Review: Borrowed Time

Naomi A. Alderman’s Borrowed Time is a Doctor Who novel first published in 2011 and recently re-released to capitalise on the success of Alderman’s award-winning The Power. In it, the Eleventh Doctor, Amy and Rory visit the headquarters of the fictional Lexington Bank in the City of London in order to have ringside seats at the 2008 financial crash (???), only to find that there’s more than one speculative bubble in the making. The bank’s employees are impossibly productive and prepared, doing vastly more work than they should have time for. Turns out that two fishy characters by the names of Symington and Blenkinsop are lending out time to all and sundry: who wouldn’t relish having an extra hour or so in the day? But the wonders of compound interest have people owing more time than there is in a lifetime – tens if not hundreds of years.

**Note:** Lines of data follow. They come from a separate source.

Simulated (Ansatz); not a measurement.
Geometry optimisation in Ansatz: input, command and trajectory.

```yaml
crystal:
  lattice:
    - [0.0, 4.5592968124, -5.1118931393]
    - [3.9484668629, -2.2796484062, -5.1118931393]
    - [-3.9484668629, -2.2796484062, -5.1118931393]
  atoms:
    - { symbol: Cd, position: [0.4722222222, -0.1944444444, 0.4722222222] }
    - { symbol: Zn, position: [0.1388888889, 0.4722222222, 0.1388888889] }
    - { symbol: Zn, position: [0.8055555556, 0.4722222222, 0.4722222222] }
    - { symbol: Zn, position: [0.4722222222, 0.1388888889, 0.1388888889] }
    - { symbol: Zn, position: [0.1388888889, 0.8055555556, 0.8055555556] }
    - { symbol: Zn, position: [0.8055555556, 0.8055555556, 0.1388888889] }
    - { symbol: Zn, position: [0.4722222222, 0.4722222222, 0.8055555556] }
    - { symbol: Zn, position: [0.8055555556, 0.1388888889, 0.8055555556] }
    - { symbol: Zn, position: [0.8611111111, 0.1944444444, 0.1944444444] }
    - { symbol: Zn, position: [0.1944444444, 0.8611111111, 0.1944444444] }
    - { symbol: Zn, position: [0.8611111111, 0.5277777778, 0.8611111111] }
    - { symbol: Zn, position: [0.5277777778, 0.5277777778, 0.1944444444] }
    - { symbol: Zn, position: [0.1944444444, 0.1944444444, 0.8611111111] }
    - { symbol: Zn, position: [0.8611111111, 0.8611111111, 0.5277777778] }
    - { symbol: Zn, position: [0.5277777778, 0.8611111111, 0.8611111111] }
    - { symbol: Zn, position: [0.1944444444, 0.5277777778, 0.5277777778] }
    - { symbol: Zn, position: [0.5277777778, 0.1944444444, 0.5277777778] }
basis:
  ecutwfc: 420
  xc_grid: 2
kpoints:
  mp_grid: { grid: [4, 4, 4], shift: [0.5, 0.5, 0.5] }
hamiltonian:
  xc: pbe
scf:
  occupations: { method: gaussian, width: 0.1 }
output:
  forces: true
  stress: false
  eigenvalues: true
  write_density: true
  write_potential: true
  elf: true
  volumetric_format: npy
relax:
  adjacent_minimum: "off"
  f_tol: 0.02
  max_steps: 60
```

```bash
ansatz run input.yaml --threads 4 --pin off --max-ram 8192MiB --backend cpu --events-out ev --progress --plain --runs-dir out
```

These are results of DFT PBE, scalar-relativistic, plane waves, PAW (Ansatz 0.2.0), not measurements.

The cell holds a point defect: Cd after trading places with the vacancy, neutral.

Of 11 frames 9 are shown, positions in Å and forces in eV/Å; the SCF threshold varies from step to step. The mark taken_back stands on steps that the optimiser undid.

Borrowed Time is, first and foremost, a lot of fun – unexpectedly so, for a novel about banking. The conceit of having time lent out like money, and on the same capitalist principles, serves to clarify the stakes of actual, real-world banking practices like those which precipitated the 2008 crisis: practices which ruined people’s lives just as thoroughly as they would have if they’d literally taken years from them. Poverty is still a major killer, even in the West, which makes bankers the biggest villains on the planet. Perhaps some of the imagery is a little on-the-nose: Symington and Blenkinsop, the predatory loan sharks, are also literal sharks. Well, shark-headed, anyway. And it’s a little difficult to believe that bankers would fall for the compound interest trick. But, hey, this is a book that’s designed to be accessible to older children as well as adults, so I can forgive a little narrative efficiency. (This is Doctor Who, after all. Subtlety has never been its strong point.)

I’m not sure how to parse the weird meta doubleness of having all this go down in a bank. Of course it’s thematically appropriate and it’s a great way of explaining the complex economics of the sub-prime mortgage crisis; but making the bankers the victims of their own behaviour (without making it explicit that they too would engage in Symington and Blenkinsop’s trickery if they had the chance) perhaps lets them off the hook a bit. What’s more, one of the sympathetic human characters goes on to lead the bank, weathering the financial crash and achieving huge success – which definitely excuses her of culpability. The novel encourages us to think that there are “good” bankers and “bad” bankers, instead of a system that incentivises risky, predatory decision-making.

Having said that, would the story work as well if it was set in a management consultancy, or a law firm? I’m not sure. I think Alderman is aiming for clarity of purpose here rather than complete ideological purity, which might be beyond the scope of a Doctor Who novel anyway. As it is, taken on its own terms, this is a clever, light adventure story with a bit of depth to it – something for everyone to enjoy.